Published 22 June 2016
Opinion
On Febr. 5, 1981, Toronto Police raided four gay bathhouses and subjected about 300 arrested, gay men to homophobic verbal and physical violence.

June is Gay Pride Month and it is a good time as any to bring attention to the 35th anniversary of the 1981 bathhouse raids in Toronto, which gave rise to the queer liberation movement in Canada. I am going to use this pivotal moment to highlight the difficulties in forming coalitions of the oppressed when the prospective partners’ activism is guided by single-oppression analyses. Specifically, this essay will examine the challenge of building solidarity across differences of sexuality, race and class in fighting systemic police violence.

On Febr. 5, 1981, the cops in the city of Toronto raided four gay bathhouses (Romans II Health and Recreation Spa, The Barracks, The Club and Richmond Street Health Emporium) and arrested about three hundred gay men. The arrestees were subjected to homophobic verbal assault, physical violence, and vile public humiliation.
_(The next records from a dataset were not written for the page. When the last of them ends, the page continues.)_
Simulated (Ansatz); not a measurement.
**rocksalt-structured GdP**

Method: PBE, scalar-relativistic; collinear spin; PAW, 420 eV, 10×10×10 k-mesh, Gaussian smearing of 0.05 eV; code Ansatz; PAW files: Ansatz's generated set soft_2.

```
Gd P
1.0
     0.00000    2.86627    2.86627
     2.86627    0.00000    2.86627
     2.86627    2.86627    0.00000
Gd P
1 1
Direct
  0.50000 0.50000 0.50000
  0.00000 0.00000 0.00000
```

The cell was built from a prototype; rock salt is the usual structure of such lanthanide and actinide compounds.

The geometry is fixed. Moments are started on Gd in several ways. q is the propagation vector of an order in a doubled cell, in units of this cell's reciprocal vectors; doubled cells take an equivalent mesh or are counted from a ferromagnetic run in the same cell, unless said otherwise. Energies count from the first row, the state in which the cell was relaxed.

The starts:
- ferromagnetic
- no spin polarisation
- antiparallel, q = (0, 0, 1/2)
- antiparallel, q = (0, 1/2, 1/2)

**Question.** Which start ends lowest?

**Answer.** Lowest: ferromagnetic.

Nadia Guidotto shares the experience of violence by one of the traumatized men in her essay Looking Back: The Bathhouse Raids in Toronto, 1981:

“I was in a room with someone when I heard a noise. I got up to open the door but it burst open and a guy in plain clothes pushed in and shoved me up against the wall, my face pushed hard. My nose was lacerated and bloodied. The cop kept punching me in the lower back and pulling my hair and saying, “You’re disgusting, faggot. Look at this dirty place.” I was choked, and something was jabbed into my neck. Before they took us out of the room, they used a pen to gouge the room number into the backs of our hands. I was naked ... Someone said, “Too bad the place doesn’t catch fire…” Somebody else said, “Too bad the showers aren’t hooked up to gas.”

Peter Bochove, the owner of the raided, badly damaged and inoperable Richmond Street Health Emporium, captured the experience of some of the men in the text Oral History: The Bathhouse Raids.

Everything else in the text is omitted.